Intel has finally defended its AVX-512 instruction set against critics who have gone so far as to wish it to die “a painful death.”
Intel Chief Architect Raja Koduri said the community loves it because it yields huge performance boosts, and Intel has an obligation to offer it across its portfolio.
“AVX-512 is a great feature. Our HPC community, AI community, love it,” Koduri said, responding to a question from PCWorld about the AVX-512 kerfuffle during Intel’s Architecture Day on August 11. “Our customers on the data center side really, really, really love it.”
Koduri said Intel has been able to help customers achieve a 285X increase in performance in “our good old CPU socket” just by taking advantage of the extension.
One person who doesn’t love AVX-512 is Linus Torvalds, the creator of the Linux. In a forum post at Real World Technologies (where he often chimes in), Torvalds spoke plainly about the instruction set that’s included in Intel’s Xeon CPUs and its 10th-gen “Ice Lake” laptop CPU such as the Core i7-1065G7.

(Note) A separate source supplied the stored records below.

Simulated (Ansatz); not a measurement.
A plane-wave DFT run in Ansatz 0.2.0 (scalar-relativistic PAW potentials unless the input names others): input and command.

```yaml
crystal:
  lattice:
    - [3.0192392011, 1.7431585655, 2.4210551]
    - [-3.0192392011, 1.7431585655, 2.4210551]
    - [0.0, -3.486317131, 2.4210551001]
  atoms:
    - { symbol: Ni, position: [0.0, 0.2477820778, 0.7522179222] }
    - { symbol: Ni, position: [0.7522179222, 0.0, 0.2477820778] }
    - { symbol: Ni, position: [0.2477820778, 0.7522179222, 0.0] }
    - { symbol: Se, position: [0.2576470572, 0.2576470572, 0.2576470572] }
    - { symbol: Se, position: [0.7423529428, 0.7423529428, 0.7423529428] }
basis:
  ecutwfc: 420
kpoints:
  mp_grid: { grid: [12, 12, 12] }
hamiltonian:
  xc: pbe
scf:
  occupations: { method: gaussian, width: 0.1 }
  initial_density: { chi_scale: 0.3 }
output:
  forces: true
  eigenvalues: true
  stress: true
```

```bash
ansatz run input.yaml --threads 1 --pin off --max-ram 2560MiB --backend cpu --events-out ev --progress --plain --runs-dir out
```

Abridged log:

“I hope AVX-512 dies a painful death, and that Intel starts fixing real problems instead of trying to create magic instructions to then create benchmarks that they can look good on,” Torvalds wrote. “I hope Intel gets back to basics: Gets their process working again, and concentrate more on regular code that isn’t HPC or some other pointless special case.”
Torvalds said what galled him about AVX-512 on desktops was the performance hit. Intel’s original Skylake-X series, for example, would be forced to lower the CPU clock speed during anything that touched AVX-512.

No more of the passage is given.